Whichever franchisor came up with the concept of Discovery Day is an unsung hero in the history of franchise sales. Prospects who might otherwise be scared off by the thought of flying out to meet a high-powered franchise salesperson were put at ease by an event that would help them learn more about the franchisor while the franchisor learned more about them. Many were attracted to the name, which had a wonderfully nonthreatening ring to it.
And soon, franchisors worldwide sold it in just that way. “Bring your spouse, but leave your checkbook at home” was the mantra. But make no mistake: Getting someone to Discovery Day is still a sale -- and perhaps the most difficult one short of the actual close. You're asking your candidate to take a day or more out of their busy schedule, spend time and money to travel to your location, and ideally persuade their spouse to come along.
The purpose of Discovery Day is fourfold. First, the candidate can learn more about you and your franchise. Second, you can further qualify the franchise prospect, both in terms of commitment (by coming to see you) and in terms of getting to know them better. Third, you can get feedback from your management team on the candidate. And finally, you can put your best foot forward and make a good impression on the prospect.
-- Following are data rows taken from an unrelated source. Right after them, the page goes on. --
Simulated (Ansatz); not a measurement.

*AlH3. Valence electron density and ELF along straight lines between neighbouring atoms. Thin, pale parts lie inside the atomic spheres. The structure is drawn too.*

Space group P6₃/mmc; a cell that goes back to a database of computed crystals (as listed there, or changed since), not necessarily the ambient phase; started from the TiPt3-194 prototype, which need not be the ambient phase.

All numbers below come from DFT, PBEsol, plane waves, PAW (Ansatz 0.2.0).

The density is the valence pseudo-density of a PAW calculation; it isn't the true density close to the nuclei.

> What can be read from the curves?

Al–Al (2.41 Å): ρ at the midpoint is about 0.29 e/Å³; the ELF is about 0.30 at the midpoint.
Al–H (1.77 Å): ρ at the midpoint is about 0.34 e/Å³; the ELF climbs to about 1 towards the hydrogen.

Remember, from a sales perspective, the candidate is (or should be) looking at more than just the franchise concept. Part of what they're buying is you and your team.
The key is building value around the Discovery Day event itself. If the candidate believes Discovery Day is simply a tool to evaluate them, they'll delay deciding whether to attend until they're ready to say yes. If, on the other hand, they believes Discovery Day will help them make an informed decision, they're much more likely to attend earlier in the sales process -- allowing you to put your best foot forward sooner rather than later.
This leads us to a problem I call the “founder’s trap.” Often, a franchise’s founders (or even some salespeople) want to be helpful and answer every question a prospective franchisee has as fully as possible. But the trap in this approach is that it eliminates the need to come in for Discovery Day.
The better alternative is to answer some of the candidate’s questions by pointing out the value they'll get out of Discovery Day, rather than providing a comprehensive answer. You want to sell the strengths of your team and the value of the meeting, so while you might give them a partial answer, be sure they know they'll get a much more detailed understanding when they come in to meet your team and see the concept firsthand.
This sometimes means checking your ego at the door. After all, you are the genius founder of the franchise -- of course you can answer every question candidates might have over the phone. But even if you can answer a question, that doesn’t necessarily mean you should. Sometimes it’s better to wait and address it in person at the Discovery Day, when you can really sell them on the concept.
It's important to have a well-choreographed process in place for your Discovery Days. While there's no definitive agenda for these meetings, these events will often involve:
A casual dinner the night before where you can get to know the prospect on an informal basis
A tour of one or more operating units (if you have physical locations)
A tour of your home office with introductions to various members of your team
Interviews with team members, during which each side will have the opportunity to ask and answer questions
A PowerPoint presentation outlining the concept, market, support provided, and other aspects of the franchise
A Discovery Day shouldn't simply be a rehash of information you've already shared with the candidate via email, over the phone, or through webinars. If they're making the investment to travel to your office, they should receive additional value that will help them in their decision-making process and overall understanding of the franchise opportunity. This again emphasizes the importance of carefully placing Discovery Day within the overall context of your entire franchise sales process.
At the end of the Discovery Day, you should let the candidate know how the management team felt about the meetings and, of course, ask for an advance. At this point, you should be looking to close, so assuming you're still impressed with the candidate, your parting conversation might sound like this:
“I haven't had a chance to speak to everyone on the team yet, but I think they were all impressed with you. If the team decides to award you a franchise, are you ready to move forward?”
If, on the other hand, you don't want to move forward with the candidate, you'll want to let them down gently. Make sure they know you're not accepting them into the franchise system for their own good—not simply because you dislike them. But do not go into specific reasons for the rejection. Simply tell them something like:
“As much as we like you as a person, our number-one concern here is always that our franchisees succeed. And while you certainly could bring some tremendous skills to the table, the team wasn't sure that your skill set was a good match for our business model.”
While a rejection is always painful for all involved, remember that it's generally in everyone’s best interest.